When I see the rule scattered across the blogosphere not to create an unlikeable character,
Is this one of those rules that can be misleading to a newer writer? (Because there were plenty that threw me when I was starting off.) An unlikeable character to me is someone I don’t care about. Not someone who is mean.
A likeable character:
- Does not always mean sweet, innocent, or moral. (Boring!)
- Does not mean everyone in the story must like them. (No conflict!)
- Does not mean they have to make morally right decisions.
- Does not mean they are polite and respectful to their parents.
- In fact, they could even be kind of obnoxious and mean to their peers. (Ramona, anyone?)
- And seriously, it doesn’t mean they have to be the outcast. (Though I suppose that’s the easy way to manipulate your reader into liking them.)
- It doesn’t mean they have to be the one being bullied and mistreated.
In fact, when done well, some of my favorite characters started off kind of like the bad guy. (I heart villains!)
Secrets to creating a likeable character:
- Create a thought life that connects the reader to the character. Major subtext needed.
- Make the reader care about the character even if he’s still rough around the edges.
- Show a home life or life outside of his/her peers that explains why a character is acting unlikeable. (Get straight to the heart.)

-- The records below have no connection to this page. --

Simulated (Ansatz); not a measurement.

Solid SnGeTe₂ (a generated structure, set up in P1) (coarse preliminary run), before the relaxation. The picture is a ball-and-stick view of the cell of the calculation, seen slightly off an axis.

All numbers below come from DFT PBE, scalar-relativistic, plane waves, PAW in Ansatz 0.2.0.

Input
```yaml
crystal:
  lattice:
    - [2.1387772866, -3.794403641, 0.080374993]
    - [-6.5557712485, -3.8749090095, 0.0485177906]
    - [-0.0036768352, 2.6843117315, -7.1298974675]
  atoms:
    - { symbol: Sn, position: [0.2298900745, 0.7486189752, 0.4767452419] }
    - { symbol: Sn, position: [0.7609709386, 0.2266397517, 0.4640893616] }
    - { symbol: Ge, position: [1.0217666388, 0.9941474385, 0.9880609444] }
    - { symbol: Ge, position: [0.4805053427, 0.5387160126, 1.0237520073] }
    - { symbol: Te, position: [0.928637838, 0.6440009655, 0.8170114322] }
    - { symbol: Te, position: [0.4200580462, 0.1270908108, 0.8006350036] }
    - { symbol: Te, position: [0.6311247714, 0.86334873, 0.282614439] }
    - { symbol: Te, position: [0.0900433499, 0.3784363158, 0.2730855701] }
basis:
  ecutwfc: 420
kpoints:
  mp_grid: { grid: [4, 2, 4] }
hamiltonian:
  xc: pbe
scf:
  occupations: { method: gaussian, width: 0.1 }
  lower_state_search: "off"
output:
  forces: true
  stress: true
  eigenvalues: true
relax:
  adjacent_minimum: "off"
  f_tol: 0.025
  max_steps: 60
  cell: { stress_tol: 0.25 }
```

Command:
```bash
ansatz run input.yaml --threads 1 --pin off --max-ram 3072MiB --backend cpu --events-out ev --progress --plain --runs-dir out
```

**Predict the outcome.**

- When no one is looking, show the soft side. Have him a save a cat or something like that.
- Show all the areas where this character could grow.
- Show the why behind the character’s unlikeable actions.
- Give him a goal that will force this unlikeable character to change.
- The most unlikeable character to me is the boring character. But show some juicy internal conflict and I’m all yours!
Any other tips? Any unlikeable likeable characters come to mind?
I’m bookmarking this one, Laura! Very good stuff!
This is extremely useful information for me right now. I’m working up character sketches today. Thanks!
Susan Elizabeth Phillips usually writes an unlikeable characters in the beginning–but you understand why they are the way they are because their motivations are clear. Then she slowly shows them changing and then by the end you are totally rooting for them.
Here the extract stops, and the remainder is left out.